Time Magazine
Modern Living
Scooby-Ooby Scopitone
Aug. 21, 1964
In some 500 bars, restaurants and servicemen's clubs throughout the U.S., the center of attention these days is a monstrous new machine called Scopitone. It is a cross between a jukebox and TV. For $.25 a throw, Scopitone projects any one of 36 musical movies on a 26-in. screen, flooding the premises with delirious color and hi-fi scooby-ooby-doo for three whole minutes. It makes a sobering combination.
Scopitone, which has been the rage of France for the past four years, was invented by a firm that sounds as if it had been founded by Jules Verne; Compagnie d'Applications Mecaniques à Electronique au Cinéma et à Atomistique (CAMECA). Since then it has spread from Marseilles to Macao; Nikita Khrushchev even has one, loaded with Marxian uplift featurettes. Actually, Scopitone's "musies" are descended from U.S. Soundies, which during World War II filled bus terminals and B-girl grottoes with grainy, black-and-white productions of The Flat Foot Floogee with the Floy Floy and A Boy in Khaki, a Girl in Lace. Television and Lucky Strike's Hit Parade put a merciful end to Soundies, but it looks as if Scopitone will be here to stay awhile.
Rights to Scopitone for the U.S. and South and Central America were snapped up for $5,000 last year by Alvin I. Malnik, 31, a Miami Beach attorney, who will soon start distributing machines manufactured in Chicago. He already has installed them in New York, San Francisco, Las Vegas and dozens of military bases, and has a backlog of 2,500 orders. If Malnik has his way, every public place from the hoitiest cocktail lounge to the toitiest pizza parlor will be swinging to musies, all of which are eventually to be produced by Malnik himself. Meanwhile, Scopitone screens are filled by French films. One typical Gallic offering, El Gato Montés, captures the jollity of the annual Pamplona fiesta with trumpet playing, flamenco dancing and the shrieks of small boys being gored by rampaging bulls in the streets.

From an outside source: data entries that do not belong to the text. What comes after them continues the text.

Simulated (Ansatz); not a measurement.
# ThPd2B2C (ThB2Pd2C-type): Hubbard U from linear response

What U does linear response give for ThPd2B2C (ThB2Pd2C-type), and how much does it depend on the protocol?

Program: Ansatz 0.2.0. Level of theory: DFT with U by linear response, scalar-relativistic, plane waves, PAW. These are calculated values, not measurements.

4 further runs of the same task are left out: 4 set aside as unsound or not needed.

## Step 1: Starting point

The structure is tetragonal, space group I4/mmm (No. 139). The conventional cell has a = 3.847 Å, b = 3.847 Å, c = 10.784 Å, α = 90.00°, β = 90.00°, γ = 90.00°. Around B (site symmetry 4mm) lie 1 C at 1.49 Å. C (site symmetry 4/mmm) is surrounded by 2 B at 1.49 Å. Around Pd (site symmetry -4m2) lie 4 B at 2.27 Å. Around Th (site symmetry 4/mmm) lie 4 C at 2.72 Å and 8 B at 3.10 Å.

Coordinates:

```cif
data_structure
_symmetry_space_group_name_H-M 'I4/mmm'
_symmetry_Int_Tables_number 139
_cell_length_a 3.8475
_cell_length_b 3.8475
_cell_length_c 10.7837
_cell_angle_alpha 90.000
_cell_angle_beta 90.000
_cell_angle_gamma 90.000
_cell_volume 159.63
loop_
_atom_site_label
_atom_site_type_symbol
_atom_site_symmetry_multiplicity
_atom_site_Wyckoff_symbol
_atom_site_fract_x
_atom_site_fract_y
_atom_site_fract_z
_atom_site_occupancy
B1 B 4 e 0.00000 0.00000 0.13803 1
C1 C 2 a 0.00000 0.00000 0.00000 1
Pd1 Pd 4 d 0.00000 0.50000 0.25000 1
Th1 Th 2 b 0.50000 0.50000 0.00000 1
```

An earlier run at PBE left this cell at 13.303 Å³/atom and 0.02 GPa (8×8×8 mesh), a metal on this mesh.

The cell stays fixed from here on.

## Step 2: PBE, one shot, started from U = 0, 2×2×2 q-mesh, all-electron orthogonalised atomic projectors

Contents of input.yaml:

The production possibilities of Scopitone films make their promoter sound like Cecil B. DeMalnik. "Take Hello, Dolly! " he says, eyes moist with enthusiasm. "Maybe we'd have an actress getting down from a train in a little hick town, and, you know, she's Dolly coming back—I really don't know the rest of the words—but then there'd probably be some people meeting her, dancing along. There's just no end to the storybook film devices we can prepare." Just for a start, he might try My Funny Ballantine, Tea for Tuborg, and Music to Cry in Your Beer By.